Of course, with 140,000 apps in its store, it's no surprise that Apple seamlessly integrated them with the iPad. The Facebook app, for example, looks just like what you see from the app store Facebook.

Apple also showed an ESPN snowmobile racing game, purchased right off the existing app store.

The app store is loaded onto the iPad, and developers are expected to develop new games specifically for the new device.

In fact, several have already been completed. For example, GameLoft rewrote its game Nova for the iPad's bigger screen, including adding a minimap you can enlarge with your fingers, or turning your fingers around a door lock to open it.

The New York Times also has a new app for the iPad. You can save articles and read them from your iPhone, resize text, and change the number of columns you see, something you can't do with any e-book reader.

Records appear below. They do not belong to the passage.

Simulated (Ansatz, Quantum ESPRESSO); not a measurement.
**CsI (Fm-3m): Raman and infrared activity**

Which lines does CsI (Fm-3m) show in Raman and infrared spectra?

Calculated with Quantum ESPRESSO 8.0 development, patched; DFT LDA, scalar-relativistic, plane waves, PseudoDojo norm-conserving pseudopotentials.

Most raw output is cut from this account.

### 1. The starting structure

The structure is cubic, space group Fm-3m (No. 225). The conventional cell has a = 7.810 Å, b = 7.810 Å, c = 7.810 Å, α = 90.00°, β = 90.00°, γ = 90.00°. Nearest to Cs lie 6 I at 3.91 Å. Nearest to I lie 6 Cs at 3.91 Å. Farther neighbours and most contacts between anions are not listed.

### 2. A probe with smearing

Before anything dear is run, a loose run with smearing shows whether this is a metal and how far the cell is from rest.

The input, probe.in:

Brushes is a painting app that lets you create art using finger gestures. Art created using this app has appeared on three New Yorker covers. The iPad version has a new color palette, the same brushes from the iPhone app, a 32X zoom ability, and painting using your fingers. You can tap a replay button to watch how you painted a picture.

Electronic Arts already has 40 apps in the app store. Now it's working on games optimized for the iPad. EA's spokesperson claims it's like watching an HDTV game right in front of your eyes. Tap on the car to see the interior. Swipe your finger up and down to change gears. Tap the rear-view mirror to look behind you.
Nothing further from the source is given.